Wetting Agent Technology

Wetting Agent Technology

The role of wetting agents has, until now, primarily been to prevent and cure dry patch or to move water through the soil surface and into the root zone. However, with water an increasingly important resource, wetting agents are taking on new roles to improve water conservation, turf health and overall turf quality that can enhance the playing experience.

Wetting agents have traditionally had two very clear and distinct functions - to move water away from the surface or to retain water in the soil profile. Penetrants move water down from the surface through the soil profile; polymers hold water within the soil profile.

The chemistry of wetting agent technology - and the clearly different purpose for each component - makes it physically impossible for any single penetrant or polymer to fulfil both roles.

How do penetrants work?

Penetrant wetting agents effectively work by making water wetter! It means each water droplet spreads more easily and can penetrate soils more readily.

This helps water move through the surface layer and helps keep the surface dry. Water moves freely down the soil profile, but is not significantly held in root zone.

If you've witnessed how water balls up on the waxy surface of a freshly polished car bonnet, that's what is happening with water that sits on a hydrophobic surface in larger droplets and it cannot penetrate into the soil (below). When you break the surface tension of the droplets, they spread far more thinly and the water can work its way into the soil profile.

To break the surface tension effectively penetrants need to be small molecules that move fast within water droplets. They also need to be able to pack tightly at the surface of the liquid to break surface tension and help the water spread (the term surfactant means surface active agent).

It is impossible for large polymer structures to move as fast and pack the water surface layer so tightly in this way - which limits the potential for any pure polymer wetting agent to help with penetration.

Penetrants are important not only to keep the surface as dry as possible after an irrigation event, but are essential to get water into the soil profile of areas that have become hydrophobic - where a 'waxy coating' that physically repels water has been laid down on the surface of soil particles.

You may think you've irrigated evenly across the green, but where hydrophobic areas prevent penetration of the water, it either sits on the surface or runs off to a non-hydrophobic low spot and infiltrates there. The result is some plants getting little or no water and suffering accordingly, whilst other areas are over saturated - leading to soft spots and inconsistent putting surfaces.

The fast, highly active action of penetrants does mean they are typically shorter lived, so you may need to re-apply them more often.

What is the role of polymers?

Polymers, sometimes referred to as block co-polymers, are far larger molecules that effectively bond water molecules onto soil particles and can therefore hold more moisture in the profile that would otherwise dry out quicker.

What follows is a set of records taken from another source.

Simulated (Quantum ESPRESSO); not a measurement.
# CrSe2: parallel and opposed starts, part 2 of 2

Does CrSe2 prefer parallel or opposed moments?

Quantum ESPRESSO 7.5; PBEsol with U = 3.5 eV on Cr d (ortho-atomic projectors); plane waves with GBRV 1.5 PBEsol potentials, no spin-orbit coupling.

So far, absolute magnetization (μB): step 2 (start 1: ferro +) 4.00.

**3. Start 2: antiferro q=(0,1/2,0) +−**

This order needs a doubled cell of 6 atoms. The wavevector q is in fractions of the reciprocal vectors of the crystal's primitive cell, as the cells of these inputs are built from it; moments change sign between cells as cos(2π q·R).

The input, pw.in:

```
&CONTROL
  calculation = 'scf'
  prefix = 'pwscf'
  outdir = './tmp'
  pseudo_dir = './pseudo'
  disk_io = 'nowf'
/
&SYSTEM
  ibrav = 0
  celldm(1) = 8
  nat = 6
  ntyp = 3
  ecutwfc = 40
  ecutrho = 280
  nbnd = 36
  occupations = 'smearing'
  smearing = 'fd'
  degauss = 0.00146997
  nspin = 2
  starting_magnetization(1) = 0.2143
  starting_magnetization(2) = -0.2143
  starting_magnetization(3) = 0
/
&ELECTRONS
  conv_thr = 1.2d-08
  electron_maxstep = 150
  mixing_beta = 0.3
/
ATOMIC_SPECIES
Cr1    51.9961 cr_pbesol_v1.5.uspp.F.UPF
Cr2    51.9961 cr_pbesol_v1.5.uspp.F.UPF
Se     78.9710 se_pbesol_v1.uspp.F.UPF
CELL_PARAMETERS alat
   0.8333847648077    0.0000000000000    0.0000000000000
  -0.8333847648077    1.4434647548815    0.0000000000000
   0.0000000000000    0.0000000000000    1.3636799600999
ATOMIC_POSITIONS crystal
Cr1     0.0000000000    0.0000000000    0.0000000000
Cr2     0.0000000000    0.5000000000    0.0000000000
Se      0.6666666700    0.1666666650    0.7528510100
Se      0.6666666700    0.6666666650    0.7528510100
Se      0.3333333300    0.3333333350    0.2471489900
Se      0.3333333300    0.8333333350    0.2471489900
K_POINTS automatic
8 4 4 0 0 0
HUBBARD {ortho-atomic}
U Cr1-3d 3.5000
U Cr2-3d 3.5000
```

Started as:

Polymers are the essential component for retaining soil moisture in the profile.

However, these larger polymer molecules are essentially ineffective as penetrants, since they move slowly within the water droplet and cannot physically cluster together at the water surface layer to break the surface tension, in the same way that a penetrant can. Water movement and flow through the soil is still restricted by surface tension and water often held in upper profile.

So which one do I choose?

If your sole intention is to move water away from the surface and you don't have any concerns about Dry Patch or retaining water in the soil profile, then a straight penetrant would be the best choice.

If you are looking to retain soil moisture to improve the efficiency of water resources and optimise plant health, the polymers are the product of choice. However, polymers on their own are limited in efficacy in getting water to where it's required, and holding it consistently and evenly in the soil profile.

Deeper thinking with Qualibra

With Qualibra the wetting agent components of both penetrant and polymerare combined and act in a complimentary way - with the penetrant helping to give a more even distribution of the polymer through the soil profile, which in turn enables it to hold soil moisture where it can be better utilised by turf roots.

As an effective water conservation agent, it holds soil moisture deep and evenly. Healthy roots grow more vigorously where there is soil moisture present.

As a benchmark, Qualibra contains the optimum balance of its selected components, with around 10% high performance penetrant and 90% water conservation polymer.

The combined action also ensures the wetting agent is better distributed in hydrophobic-prone soils, which alleviates problems where they exist and is highly effective in preventing Dry Patch occurring.

Furthermore, the penetrant fraction delivers the water movement from the playing surface, which ensures it stays firm and playable, but also prevents soil becoming too wet and saturated. Trials have shown that Qualibra is more effective in getting soils back to optimum soil moisture and with significantly less irrigation than other wetting agents tested, but avoids holding too much water that could adversely affect turf health or playability.

Integrated wetting agent programmes

It's important to remember that wetting agents won't change the fundamental structure of soil or cure underlying problems simply by their application.

It is therefore essential that you still undertake the essential aeration and organic matter management, and aim to avoid compaction, that will make the soils as conducive as possible for surface drainage, soil moisture retention and root development.